N.D. sociologist accesses information on race riots from archives
By KEN BRADFORD
Tribune Staff Writer
File folders from the Lemberg Center archives are bulging with newspaper clippings that are beginning to crumble. Dan Myers, a professor at the
University of Notre Dame, hopes the information can be preserved for future study.|
Tribune Photo/JIM RIDER
Dan Myers is amazed at his good fortune.
Information is the crude oil of academic research. It provides the fuel for new ideas and knocks the rust off old ones.
And Myers, a sociology professor at the University of Notre Dame, is sitting on a geyser of material that had been whispered about among researchers in his field.
Myers, almost by accident, controls the archives from the Lemberg Center for the Study of Violence, formerly at Brandeis University.
He and his students are working their way through the archives, which detail thousands of race riots that occurred between 1966 and 1973.
"Previously, research said there were a couple hundred race riots during that period," he said. "We haven't been through everything here yet, but we already know of at least 3,500 incidents.
"There are hundreds and hundreds of riots most people didn't even know about. This will give us a fuller picture of what was going on," he said.
Race riots were part of the volatile fabric of the mid-'60s. Anyone old enough to watch TV at the time will recall footage on the national news of stores ablaze and the bloody faces of rioters and police officers alike.
A riot that began Aug. 11, 1965, in the south central Los Angeles neighborhood of Watts resulted in 34 dead, 1,000 injured and 4,000 arrested.

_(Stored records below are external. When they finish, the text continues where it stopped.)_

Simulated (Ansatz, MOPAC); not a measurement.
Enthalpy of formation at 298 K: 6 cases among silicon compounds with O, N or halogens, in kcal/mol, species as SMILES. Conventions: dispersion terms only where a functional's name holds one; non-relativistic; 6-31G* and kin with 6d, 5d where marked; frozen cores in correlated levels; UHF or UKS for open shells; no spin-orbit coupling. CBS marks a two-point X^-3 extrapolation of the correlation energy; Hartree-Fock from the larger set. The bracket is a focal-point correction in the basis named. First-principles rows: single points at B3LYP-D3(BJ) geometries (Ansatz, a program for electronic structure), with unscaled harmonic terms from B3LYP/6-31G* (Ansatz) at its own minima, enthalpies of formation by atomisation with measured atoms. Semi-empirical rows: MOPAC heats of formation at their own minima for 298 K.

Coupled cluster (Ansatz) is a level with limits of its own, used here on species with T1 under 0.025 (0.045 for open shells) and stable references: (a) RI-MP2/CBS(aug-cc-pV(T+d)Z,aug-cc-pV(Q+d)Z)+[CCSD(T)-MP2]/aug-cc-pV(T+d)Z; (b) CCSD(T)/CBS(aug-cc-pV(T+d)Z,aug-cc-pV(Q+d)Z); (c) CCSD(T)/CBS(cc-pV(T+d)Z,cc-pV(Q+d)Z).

Two major riots followed in 1967. A three-day free-for-all in Newark, N.J., in mid-July resulted in 26 dead, 1,100 injured and 1,600 under arrest. Two weeks later, in Detroit, a riot left a death toll of 43.
For Myers, 34, riots carry no personal interest. He was born in Xenia, Ohio, after the Watts riot and was still in diapers during the Newark and Detroit riots.
He started looking into race disturbances as an undergraduate at Ohio State University. His interest grew, and he was working on his doctorate at the University of Wisconsin when he heard murmurs of a vast collection of documents on race riots.
He made inquiries but was unable to find this legendary archive.
But after he moved to Notre Dame in 1997, he received a phone call that unraveled the mystery. The answer was to be found at Manchester College in North Manchester, Ind.
Brandeis, a Jewish-sponsored school just outside of Boston, had received gift money that allowed it to open the Lemberg Center for the Study of Violence.
From 1966 to 1973, the center compiled newspaper clippings, taped interviews and paid for a Roper Poll study about race riots.
By 1973, racial violence was becoming less common, and the Lemberg Center closed.
A story in The Justice, the Brandeis student newspaper, from Sept. 18, 1973, attributed the closing to a decrease in funding and a sense that the center had completed its task.
There also was concern in the Brandeis community that information gathered at Lemberg would be used to help mayors "put down riots and further oppress city populations," The Justice reported.
In any case, the center closed and the archive suddenly had no home. "For a time, all this was stuffed under a stairwell at Brandeis," Myers said.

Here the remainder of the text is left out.